Customize your website for Different Locales
Convert IP Addresses to Country Names for Web Page Localization
Introduction
Localization is one of the watch-words of the watchwords of the modern internet. The big sites like Google seem to do this almost effortlessly. They know where you live... Or, at least they know which country your ISP is from and tailor their services and the advertising they provide accordingly. Have you ever wondered how they do this? This tutorial will show you how it's done and will even enable you to provied the same kind of services for your own website! Have you thought of what you could do if you could target your content with some accuracy to varous people around the world. No longer would you be tied to a single market, you can finally leverage the true power of the internet to sell globally!
Like many web deveolpers I came into this area because I wanted to set-up stores that linked into both eBay and Amazon but that appealed to more than one market. The major driver was my eBay Misspelling Search Tool which allows users from most English-speaking territories to use the misspelling generation tool to search their local eBay stores for products that have been listed under incorrect spellings. This necessitates allowing for a number of countries (US, UK, Canada, Australia, India, Ireland). Originally I wrote this defaulting to the USA with the users chosing their country. But this was clunky and I wanted the interface to be as 'neat' as possible. As a result I developed this country assignment algorithm to automatically fill the correct country so that users automatically saw the results for their particular territories. For my Amazon Search and Price Comparison page I created an equivalent system using PERL to directe visitors to the appropriate localized version of Amazon.
As an example, look at the table below. It will show you your IP address as well as the country that IP maps to and the flag corresponding to the country. This was all done automatically as soon as you navigated to this page:
Your IP Information |
|---|
| Your IP address: 38.103.63.62 |
| Your numberical IP address: 644300606 |
| Your country name: UNITED STATES |
| Your country code: US |
As demonstrated in the table above I can actually glean a fair amount of information about your IP address quite easily. It's then possible to manipulate this information to do useful or interesting things (such as displaying the flag in the example above). Now that you've seen an example, I'll take you through precisely how the code was written so that you can, if you wish, do the same kind of thing for yourself.
Putting it all together:
Designing your own country identification code
Page Map |
|
|---|---|
| Copyright and Header | Querying the Database |
| Overview: | Conclusion |
| Obtaining the Data | Join the Mailing List |
| Parsing the File |
Copyright and Header | ||||||||
|
COPYRIGHT NOTICE:
Copyright 2005 – 2006 Dyfed Lloyd Evans, all rights reserved.

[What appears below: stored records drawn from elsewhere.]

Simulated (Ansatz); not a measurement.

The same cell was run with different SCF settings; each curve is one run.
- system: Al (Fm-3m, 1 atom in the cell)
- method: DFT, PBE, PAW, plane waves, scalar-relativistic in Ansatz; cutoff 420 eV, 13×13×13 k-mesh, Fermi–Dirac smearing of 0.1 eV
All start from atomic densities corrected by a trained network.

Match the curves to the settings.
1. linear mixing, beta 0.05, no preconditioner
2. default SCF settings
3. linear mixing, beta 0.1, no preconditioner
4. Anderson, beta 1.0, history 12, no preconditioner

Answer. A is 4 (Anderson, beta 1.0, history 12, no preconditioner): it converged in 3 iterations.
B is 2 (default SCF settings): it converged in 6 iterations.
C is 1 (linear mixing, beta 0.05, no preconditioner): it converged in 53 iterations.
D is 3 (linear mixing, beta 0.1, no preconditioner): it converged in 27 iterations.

The scripts detailed on this page may be used and modified free of charge by anyone as long as this copyright notice and the comments above remain intact. By using this code you agree to indemnify Dyfed Lloyd Evans from any liability that might arise from their use.
This code is released under the GPL license. Selling the code for this program without the prior written consent of the author is expressly forbidden. Obtain permission before redistributing this software over the Internet or in any other medium. In all cases copyright and header must remain intact.
If you find this code useful and employ it or modify it for your own site, please include a link to this page http://www.celtnet.org.uk/info/IP-to-country-converter.php on your links page.
Overview:
The process of converting IP addresses to a country name is fairly simple. It's a question of obtaining a list of IP addresses for each country, loading these into a database (MySQL) and using this to look-up the IP address of anyone who accesses your web pages. You should then know what country your visitors come from and you can do useful things with that information. The one-sentence summary is fairly simple, but it's a little bit more complicated to actually turn this into something useful. In the explanations below I shall go into the entire process in some detail.
Obtaining the Data:
The allocaton of IP addresses are handled by five so-called Regional Internet Registries (RIRs) which are RIPE NCC (Europe), ARIN (North Americ and part of the Caribbean), LACNIC (Latin America and Caribbean), APNIC (Asia Pacific) and AfrINIC (Africa). Each of these publish a daily list of all the registry data. Thankfully all the files generated are available via anonymous FTP and the files produced by all the repositories are of the same formats so they can be added together and analyzed with the same code. To give you an example of what you're dealing with, here is a snippet of the European data file:
ripencc|GR|ipv4|62.1.0.0|65536|20000216|allocated
ripencc|CH|ipv4|62.2.0.0|65536|19981211|allocated
ripencc|SA|ipv4|62.3.0.0|8192|20000721|allocated
ripencc|SA|ipv4|62.3.32.0|8192|20020109|allocated
ripencc|GB|ipv4|62.3.64.0|16384|20010629|allocated
ripencc|SE|ipv4|62.3.128.0|8192|20001005|allocated
ripencc|PL|ipv4|62.3.160.0|8192|20020114|allocated
ripencc|GB|ipv4|62.3.192.0|16384|20030212|allocated
ripencc|FR|ipv4|62.4.0.0|8192|19970513|allocated
Personally I use a perl wrapper around the FTP application ncftp to fetch the data (you can find the FTP sites on this page [look down the left hand side for the list of sites]). What I do is feed the FTP addresses into an array then iterate through each one to fetch the data fles (each datasource has a link to the latest datafile named delegated-*-latest). Once downloaded the file is parsed to get the data I need and this parsed data is input into a single file for later uploading to the database. I then check the number of lines in the opuput file to make sure there are more than 65 000 (currently there are over 75 000). This ensures that there was no problem with the downloaded files of the FTP process. If all is well I remove the previous day's files (which have been zipped) and I zip up the current day's files. The data centres update their files on a daily basis and it's worthwhile updating at least twice a week as the larger files can fluctuate by several hundred entries.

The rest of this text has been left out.